Expand description

tongrams: Tons of N-grams

tongrams is a crate to index and query large language models in compressed space, in which the data structures are presented in the following papers:

This is a Rust port of tongrams C++ library.

What can do

  • Store N-gram language models with frequency counts.

  • Look up N-grams to get the frequency counts.

Features

  • Compressed language model. tongrams-rs can store large N-gram language models in very compressed space. For example, the word N-gram datasets (N=1..5) in test_data are stored in only 2.6 bytes per gram.

  • Time and memory efficiency. tongrams-rs employs Elias-Fano Trie, which cleverly encodes a trie data structure consisting of N-grams through Elias-Fano codes, enabling fast lookups in compressed space.

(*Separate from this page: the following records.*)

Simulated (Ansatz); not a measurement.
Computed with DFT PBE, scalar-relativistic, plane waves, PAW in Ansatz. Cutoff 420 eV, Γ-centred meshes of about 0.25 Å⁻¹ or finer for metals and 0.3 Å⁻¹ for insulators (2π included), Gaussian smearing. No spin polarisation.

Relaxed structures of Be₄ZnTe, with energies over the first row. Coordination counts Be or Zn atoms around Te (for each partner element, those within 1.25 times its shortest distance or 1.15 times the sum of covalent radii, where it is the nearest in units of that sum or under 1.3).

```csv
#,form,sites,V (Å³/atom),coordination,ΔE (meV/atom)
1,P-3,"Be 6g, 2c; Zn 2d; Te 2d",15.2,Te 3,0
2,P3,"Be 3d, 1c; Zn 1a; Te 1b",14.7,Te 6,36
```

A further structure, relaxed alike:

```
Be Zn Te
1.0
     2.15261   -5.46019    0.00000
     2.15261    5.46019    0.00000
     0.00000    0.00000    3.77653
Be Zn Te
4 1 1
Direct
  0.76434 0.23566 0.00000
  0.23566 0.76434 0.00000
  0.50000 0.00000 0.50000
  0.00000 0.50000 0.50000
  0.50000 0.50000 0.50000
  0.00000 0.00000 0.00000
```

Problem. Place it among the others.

  • Pure Rust. tongrams-rs is written only in Rust and can be easily pluged into your Rust codes.

Input data format

The file format of N-gram counts files is the same as that used in tongrams, a modified Google format, where

  • one separate file for each distinct value of N (order) lists one gram per row,
  • each header row <number_of_grams> indicates the number of N-grams in the file,
  • tokens in a gram <gram> are sparated by a space (e.g., the same time), and
  • a gram <gram> and the count <count> are sparated by a horizontal tab.
<number_of_grams>
<gram1><TAB><count1>
<gram2><TAB><count2>
<gram3><TAB><count3>
...

For example,

61516
the // parent       1
the function is     22
the function a      4
the function to     1
the function and    1
...

Examples

The following code uses datasets in test_data at the root of this repository.

use tongrams::EliasFanoTrieCountLm;

// File names of N-grams.
let filenames = vec![
    "../test_data/1-grams.sorted.gz",
    "../test_data/2-grams.sorted.gz",
    "../test_data/3-grams.sorted.gz",
];

// Builds the language model from n-gram counts files.
let lm = EliasFanoTrieCountLm::from_gz_files(&filenames).unwrap();

// Creates the instance for lookup.
let mut lookuper = lm.lookuper();

// Gets the count of a query N-gram written in a space-separated string.
assert_eq!(lookuper.with_str("vector"), Some(182));
assert_eq!(lookuper.with_str("in order"), Some(47));
assert_eq!(lookuper.with_str("the same memory"), Some(8));
assert_eq!(lookuper.with_str("vector is array"), None);

// Gets the count of a query N-gram formed by a string array.
assert_eq!(lookuper.with_tokens(&["vector"]), Some(182));
assert_eq!(lookuper.with_tokens(&["in", "order"]), Some(47));
assert_eq!(lookuper.with_tokens(&["the", "same", "memory"]), Some(8));
assert_eq!(lookuper.with_tokens(&["vector", "is", "array"]), None);

// Serializes the index into a writable stream.
let mut data = vec![];
lm.serialize_into(&mut data).unwrap();

// Deserializes the index from a readable stream.
let other = EliasFanoTrieCountLm::deserialize_from(&data[..]).unwrap();
assert_eq!(lm.num_orders(), other.num_orders());
assert_eq!(lm.num_grams(), other.num_grams());

Re-exports

pub use gram::Gram;
pub use record::Record;
pub use trie_count_lm::TrieCountLm;
pub use loader::GramsFileFormats;
pub use loader::GramsLoader;
pub use parser::GramsParser;
pub use vocabulary::Vocabulary;

Modules

Structs

Compact double-array implementation of Vocabulary.

Spece-efficient implementation of RankArray with Elias-Fano gapped encording.

Spece-efficient implementation of TrieArray with Elias-Fano encording.

Simple implementation of RankArray with Vec<usize>.

Simple implementation of TrieArray with Vec<usize>.

Simple implementation of Vocabulary with HashMap.

Constants

The separator for grams and count.

The maximum order of N-grams (i.e., 1 <= N <= 8).

The separator for tokens.

Traits

Trait for a data structure for storing count ranks.

Trait for a data structure for sorted arrays of each trie level.

Type Definitions

Elias-Fano Trie implementation of TrieCountLm. This configuration is similar to ef_trie_PSEF_ranks_count_lm in the original tongrams.

Simple implementation of TrieCountLm. Note that this is for debug, and do NOT use it for storing massive datasets.